This view is expressed in the book Eaarth (spelled wrong to indicate that the planet is no longer the Earth we once knew!).
I find the idea of halting growth to be abhorrent.
What is growth? Growth is an either an increase in population or an increase in wealth.
Population increase is problematic but that is not a problem in the western world where population is basically stable, our real problem is increasing wealth. The problem with our increasing wealth is not that it is necessarily harmful to the environment and usustainable and thus destined to end in a catastrophic collapse (see Jared Diamond's book Collapse). The problem with our growth is that it is poorly defined.
A private company that borrows money from the bank cannot report that money as profit, if they did their shareholders would eat them alive. Similarly if a company borrowed money from the bank and spent it on things other than infrastructure that allowed them to make more money (like new equipment) they would be in big big trouble.

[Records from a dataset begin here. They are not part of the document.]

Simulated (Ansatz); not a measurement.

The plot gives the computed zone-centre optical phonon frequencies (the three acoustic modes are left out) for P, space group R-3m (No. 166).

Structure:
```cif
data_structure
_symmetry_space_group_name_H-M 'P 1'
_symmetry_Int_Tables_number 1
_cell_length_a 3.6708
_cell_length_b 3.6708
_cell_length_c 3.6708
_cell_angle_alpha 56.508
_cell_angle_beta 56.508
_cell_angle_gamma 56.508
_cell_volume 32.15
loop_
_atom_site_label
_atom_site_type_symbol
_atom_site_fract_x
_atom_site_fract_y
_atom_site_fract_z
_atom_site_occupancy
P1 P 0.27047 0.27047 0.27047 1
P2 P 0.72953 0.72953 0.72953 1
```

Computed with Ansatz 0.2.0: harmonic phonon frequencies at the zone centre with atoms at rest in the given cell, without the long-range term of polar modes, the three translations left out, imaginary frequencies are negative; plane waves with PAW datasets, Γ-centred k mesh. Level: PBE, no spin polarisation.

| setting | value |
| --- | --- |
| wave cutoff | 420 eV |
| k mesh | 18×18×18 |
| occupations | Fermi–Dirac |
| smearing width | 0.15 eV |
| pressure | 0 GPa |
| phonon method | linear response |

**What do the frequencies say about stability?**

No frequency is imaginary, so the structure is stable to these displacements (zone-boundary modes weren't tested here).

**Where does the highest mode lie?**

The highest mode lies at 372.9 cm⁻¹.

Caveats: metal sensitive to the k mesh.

If borrowing money that you later need to pay back is not "growth" then depleting the resources of the planet without increasing the long term value of those resources is not growth it is just borrowing value without a plan to pay it back. Our version of growth is just doing the same stupid thing only doing it more. The skills and technology exist for us to increase our wealth in a real sense. If the incentives were correct we would be motivated to develop technologies that utilize resources in a more and more efficient manner such that we never end up running out of resources.
We are no where near efficient enough at the moment to talk about living within our means we need to grow out of this wasteful local minimum and continue to progress towards a world were every individual is free to pursue life to it's maximum potential.